Born in Poland, the composer Mieczyslaw Weinberg (also known as Moishe Vainberg and variants thereof), in spite of the majority of refugees at the approach of Nazi armies, fled East to the Soviet Union, rather than West to Paris or Lisbon. Apparently, he preferred Russian anti-Semitism to German and Polish. He chose with no really good outcome available. The Nazis killed the family that remained. He met Shostakovich, who examined the score of Weinberg's Symphony #1 and recognized his talent immediately. Although influenced by Shostakovich, he never studied with him. They were more like colleagues and friends. Weinberg assumed aspects of Shostakovich's style and moreover had the talent to write as well as the older man. Indeed, many consider him the equal of Shostakovich and Prokofiev. However, Weinberg also influenced Shostakovich and got him interested in Jewish melody and string quartet writing. The two competed in a friendly way to see who could produce more string quartets. Shostakovich was one up at the time of his death.

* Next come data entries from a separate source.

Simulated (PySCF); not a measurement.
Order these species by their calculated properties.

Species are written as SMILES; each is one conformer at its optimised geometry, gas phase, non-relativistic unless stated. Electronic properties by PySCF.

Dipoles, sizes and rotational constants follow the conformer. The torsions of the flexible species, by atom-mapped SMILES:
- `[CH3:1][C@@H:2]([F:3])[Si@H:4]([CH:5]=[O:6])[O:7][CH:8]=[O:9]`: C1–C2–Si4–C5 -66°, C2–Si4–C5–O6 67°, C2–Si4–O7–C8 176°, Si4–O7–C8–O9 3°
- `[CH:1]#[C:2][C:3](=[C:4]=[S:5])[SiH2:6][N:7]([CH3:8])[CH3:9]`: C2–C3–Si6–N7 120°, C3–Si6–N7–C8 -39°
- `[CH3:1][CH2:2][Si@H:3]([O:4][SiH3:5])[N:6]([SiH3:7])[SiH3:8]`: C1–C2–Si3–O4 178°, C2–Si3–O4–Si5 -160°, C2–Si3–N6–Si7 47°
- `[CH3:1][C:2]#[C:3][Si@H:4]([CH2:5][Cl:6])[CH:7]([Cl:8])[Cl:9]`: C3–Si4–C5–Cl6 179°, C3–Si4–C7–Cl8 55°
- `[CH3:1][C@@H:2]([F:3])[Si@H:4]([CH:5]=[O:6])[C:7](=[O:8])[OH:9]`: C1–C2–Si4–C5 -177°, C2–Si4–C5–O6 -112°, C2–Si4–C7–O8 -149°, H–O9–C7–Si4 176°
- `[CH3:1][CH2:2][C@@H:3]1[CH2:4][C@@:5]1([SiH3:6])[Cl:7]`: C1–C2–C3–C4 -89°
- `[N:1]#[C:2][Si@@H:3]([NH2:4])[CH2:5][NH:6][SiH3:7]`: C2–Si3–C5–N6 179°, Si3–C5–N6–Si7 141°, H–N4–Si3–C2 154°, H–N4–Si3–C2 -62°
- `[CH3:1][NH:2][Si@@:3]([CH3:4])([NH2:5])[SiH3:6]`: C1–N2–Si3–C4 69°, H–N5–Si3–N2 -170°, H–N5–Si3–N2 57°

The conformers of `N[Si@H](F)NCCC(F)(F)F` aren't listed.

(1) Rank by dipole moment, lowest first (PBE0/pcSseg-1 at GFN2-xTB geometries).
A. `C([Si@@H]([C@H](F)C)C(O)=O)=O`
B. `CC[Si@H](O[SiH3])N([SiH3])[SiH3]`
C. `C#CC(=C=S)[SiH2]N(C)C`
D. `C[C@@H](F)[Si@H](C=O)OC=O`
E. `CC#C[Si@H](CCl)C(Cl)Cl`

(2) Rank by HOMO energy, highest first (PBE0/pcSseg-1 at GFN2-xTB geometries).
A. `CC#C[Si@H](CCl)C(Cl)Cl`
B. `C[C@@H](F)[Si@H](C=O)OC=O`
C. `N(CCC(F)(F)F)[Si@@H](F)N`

Soviet music administrative muck-a-mucks mostly ignored Weinberg's music, but fortunately he attracted the admiration of really good Russian musicians, who performed him anyway. Nevertheless, Weinberg seldom received official commissions, and in fact, he almost "disappeared" in the anti-Semitic pograms, the so-called "doctors' plot," after World War II. Only Stalin's death saved him. The new government decreed the charges trumped-up and released both him and the doctors. He lived long enough to complete 22 symphonies, 17 string quartets, a boatload of other chamber and orchestral music, film scores, ballets, and an opera, although he never achieved economic security.

We can dispense with The Banners of Peace right away. It's the kind of thing Soviet composers turned out by the bushel for Party functions. Weinberg's score isn't any worse than the average and much better written than some, but it's capable, rather than personal.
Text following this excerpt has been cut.